Lueders’ wife, Velda, is a Realtor in Conway. Their family includes daughters Elizabeth Lawrence of Breckenridge, Colorado, and Catherine Parton of Tulsa, Oklahoma; and Elizabeth’s daughter, Zoe.

Outdoorsmen, the coaches will also spend time fishing.

“I’m not making any plans the first year; I’m just going to wing it,” Boucher said. “I’m going to fish, go to ballgames, putter and do whatever. I’ve spent the past two years as a weekend warrior building a cabin in Mountain View on the White River. We finished around Thanksgiving to have the family there, so we’ll spend some time up there. I like to fish; I like to hunt; I like being outside.”

Before then, though, there’s one more season at The Field. A benefit game against Rogers on Feb. 29 will start the season.

Lueders said he knows his emotions will catch up with him.

“I’ll be sad at the end; I know that,” he said. “I’m a softie at the end.”

Boucher said he thinks their last Wampus Cat team will be fine.
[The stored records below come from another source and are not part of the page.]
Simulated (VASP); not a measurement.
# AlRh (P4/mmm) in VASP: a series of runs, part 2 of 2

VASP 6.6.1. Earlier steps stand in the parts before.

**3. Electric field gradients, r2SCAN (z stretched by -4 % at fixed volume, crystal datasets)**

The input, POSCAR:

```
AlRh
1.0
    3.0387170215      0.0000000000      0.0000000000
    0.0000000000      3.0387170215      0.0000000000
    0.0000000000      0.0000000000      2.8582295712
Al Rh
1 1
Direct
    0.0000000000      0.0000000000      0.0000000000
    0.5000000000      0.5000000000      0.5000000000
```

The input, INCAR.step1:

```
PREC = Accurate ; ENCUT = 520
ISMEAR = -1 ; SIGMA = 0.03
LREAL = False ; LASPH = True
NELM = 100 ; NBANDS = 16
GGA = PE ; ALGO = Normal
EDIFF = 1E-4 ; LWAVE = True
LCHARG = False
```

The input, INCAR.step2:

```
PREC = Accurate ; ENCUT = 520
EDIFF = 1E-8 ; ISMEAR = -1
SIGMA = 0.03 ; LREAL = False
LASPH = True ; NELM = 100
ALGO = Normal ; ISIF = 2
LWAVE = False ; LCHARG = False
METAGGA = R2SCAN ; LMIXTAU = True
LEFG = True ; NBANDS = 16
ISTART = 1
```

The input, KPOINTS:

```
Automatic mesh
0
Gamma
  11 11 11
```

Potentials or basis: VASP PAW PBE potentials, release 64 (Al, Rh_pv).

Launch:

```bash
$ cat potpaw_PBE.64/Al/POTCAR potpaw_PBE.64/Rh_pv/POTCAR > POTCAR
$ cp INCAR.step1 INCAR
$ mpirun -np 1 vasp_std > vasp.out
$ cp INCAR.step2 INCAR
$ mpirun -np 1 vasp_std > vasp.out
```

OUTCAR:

“We have some good role-players in the upper grades,” he said. “We have really good sophomore and freshman classes — very, very, very good — that I will not see as their coach, but somebody’s going to come in there and be really lucky. They’re going to be good. We’re trying to work those guys and get them some playing time as much as possible so they’re ready once these seniors leave.

“I say it every year, but I think we’re going to be OK. We’ve got a lot of work to do, and we’ll see how that goes, but I don’t want to leave the cupboard bare.”